The barbecue was meant to be a one-time gesture of support, but it evolved into an annual, nationwide celebration of all Canadian food. It’s held every year on the Saturday of the August long weekend, when so many Canadians gather for feasts.

“It was already a day when people tended to eat locally, so we named it Food Day Canada and haven’t looked back,” Stewart said.

This year, the theme is “Shine a Light on Canadian Cuisine,” and 22 structures across Canada will be lit up in red and white in honour of Canada’s food scene, including Niagara Falls, the CN Tower, Confederation Centre in St. John’s and B.C. Place in Vancouver.

U of G’s executive chef Vijay Nair says for him, Food Day Canada is about the commitment to local farmers and producers. His team works year-round with local community leaders and food producers, from day-to-day to award-winning events and occasions. 

Food Day Canada is the opportunity for us to reflect on the importance of our food culture on campus and to draw inspiration from other chefs, to create a more sustainable food future,” he said.

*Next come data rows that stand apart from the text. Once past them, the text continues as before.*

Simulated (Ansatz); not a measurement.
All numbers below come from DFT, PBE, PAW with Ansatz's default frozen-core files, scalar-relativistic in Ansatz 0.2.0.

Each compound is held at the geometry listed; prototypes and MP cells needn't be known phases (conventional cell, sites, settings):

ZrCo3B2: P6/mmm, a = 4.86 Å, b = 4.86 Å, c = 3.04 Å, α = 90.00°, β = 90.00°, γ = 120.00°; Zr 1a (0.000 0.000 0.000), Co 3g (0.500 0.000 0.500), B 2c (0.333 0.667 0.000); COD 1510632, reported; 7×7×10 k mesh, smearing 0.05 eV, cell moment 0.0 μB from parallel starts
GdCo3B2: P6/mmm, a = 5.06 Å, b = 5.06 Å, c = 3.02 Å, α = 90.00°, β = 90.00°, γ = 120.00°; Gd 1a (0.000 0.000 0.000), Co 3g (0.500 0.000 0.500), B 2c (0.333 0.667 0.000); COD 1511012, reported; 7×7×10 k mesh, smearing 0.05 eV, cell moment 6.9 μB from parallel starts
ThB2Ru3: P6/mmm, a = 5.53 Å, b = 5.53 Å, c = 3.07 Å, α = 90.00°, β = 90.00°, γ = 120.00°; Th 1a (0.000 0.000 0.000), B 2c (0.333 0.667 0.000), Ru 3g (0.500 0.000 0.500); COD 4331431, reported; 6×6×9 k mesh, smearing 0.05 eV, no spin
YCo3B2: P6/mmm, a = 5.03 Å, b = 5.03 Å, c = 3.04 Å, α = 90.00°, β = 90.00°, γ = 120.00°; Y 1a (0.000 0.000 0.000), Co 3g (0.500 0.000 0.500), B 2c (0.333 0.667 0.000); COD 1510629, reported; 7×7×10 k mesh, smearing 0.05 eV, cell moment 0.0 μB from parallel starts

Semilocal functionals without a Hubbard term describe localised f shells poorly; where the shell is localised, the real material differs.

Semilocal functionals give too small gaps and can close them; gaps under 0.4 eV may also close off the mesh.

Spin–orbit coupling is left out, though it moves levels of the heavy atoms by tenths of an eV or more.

On Aug. 3, Stewart is encouraging people to post photos of their Canadian-grown meals using the #FoodDayCanada hashtag on Facebook, Instagram and Twitter, and follow the @fooddaycanada social media feeds.

“The goal of eating from our own backyards — whether locally, regionally or nationally — is extraordinarily important to the future of Canada and to our local growers,” she said.

“Shopping is a political act and the food choices we make matter.”